Dear Howard,
I must confess, that the logic of Your Arguments is always a very great pleasure, a light in the darkness of December.
Thank You
Andreas (Berlin)


Am 20.12.2013 19:54, schrieb howard posner:
On Dec 19, 2013, at 5:27 AM, Christopher Wilke<[email protected]>  wrote:

  This also fits in nicely with Richard Taruskin's often stated thesis
   that early music performance practice today is really a modern
   fabrication that seeks to apply 20th (now 21st) century aesthetic
   preferences to past music.
This would make sense only if there were a single 20th-century aesthetic 
preference.

Taruskin's usual lucidity rather deserted him here, floating away in a sea of abstract 
nouns.  It all falls apart when you try to be specific about it.  For example, he 
famously suggested (in his article in Early Music magazine around 1983, if not in Text 
and Act, a book I've never succeeded in slogging all the way through) that Emma Kirkby's 
straight delivery had as much to do with Joan Baez as with being historically informed, 
an odd notion in my view, since I always found Baez' vibrato too intense for my taste.  
But even assuming Taruskin chose a good example, why did Kirkby emulate Baez, rather than 
some other singer who was popular in the sixties and early seventies?  She could have 
chosen to sing like Elvis Presley, Frank Sinatra, Rod McKuen, Mick Jagger, Bob Dylan, 
Janis Joplin (wouldn't you love to hear Jagger and Joplin sing "Sweet Kate"?), 
John Lennon, Andy Williams, Merle Haggard, Birgit Nilsson or Beverly Sills, all of whom 
represented current aesthetic prefere!
nc!
  es.  Why not any of them as the model for a "modern fabrication"?  I'm 
inclined to go for the obvious explanation that answers questions rather than raising 
them: people in early are doing what they think they're doing.
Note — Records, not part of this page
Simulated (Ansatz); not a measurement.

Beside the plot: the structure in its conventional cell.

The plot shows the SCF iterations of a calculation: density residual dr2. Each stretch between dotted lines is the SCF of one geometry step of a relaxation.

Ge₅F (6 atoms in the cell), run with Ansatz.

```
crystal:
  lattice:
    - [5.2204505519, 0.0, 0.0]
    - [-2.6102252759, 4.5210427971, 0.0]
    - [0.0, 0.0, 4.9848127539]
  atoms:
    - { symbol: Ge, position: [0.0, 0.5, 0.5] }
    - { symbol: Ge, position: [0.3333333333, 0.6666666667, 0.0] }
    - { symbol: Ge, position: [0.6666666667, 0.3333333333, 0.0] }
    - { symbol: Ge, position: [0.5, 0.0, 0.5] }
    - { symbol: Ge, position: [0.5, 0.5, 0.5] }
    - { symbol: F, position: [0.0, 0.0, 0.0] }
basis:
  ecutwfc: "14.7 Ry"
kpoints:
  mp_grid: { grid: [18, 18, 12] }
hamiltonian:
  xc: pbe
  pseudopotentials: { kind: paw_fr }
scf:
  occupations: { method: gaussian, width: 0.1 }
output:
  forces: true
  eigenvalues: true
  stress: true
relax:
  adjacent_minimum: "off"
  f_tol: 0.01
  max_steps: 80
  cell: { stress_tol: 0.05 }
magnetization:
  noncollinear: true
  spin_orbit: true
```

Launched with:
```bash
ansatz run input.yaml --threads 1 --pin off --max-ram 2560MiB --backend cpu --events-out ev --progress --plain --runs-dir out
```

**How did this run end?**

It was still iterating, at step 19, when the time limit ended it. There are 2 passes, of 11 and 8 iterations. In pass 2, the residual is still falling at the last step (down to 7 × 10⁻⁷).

The important thing about "20th-century aesthetic preferences to past music" is that the 20th 
century preferred past music.  Audiences turned out for music of the 18th and 19th centuries more than for 
the new stuff.  That had never happened before.  Classical music, and the symphony orchestra in particular, 
became museums preserving music of previous generations, and the logical and inevitable outgrowth of that 
phenomenon was that some of the curators wanted to do it "right," just like the curators who 
cleaned the old cloudy varnish off the Rembrandt painting called the "Night Watch" and discovered 
it wasn't a night scene at all.

   Indeed, the technically clean, vibrato-less,
   metronomic, inexpressive character of many performances of early music
   nowadays seems to be an artistic reflection of mechanized
   industrialization, assembly lines,
Because early musicians spend lots of time in factories????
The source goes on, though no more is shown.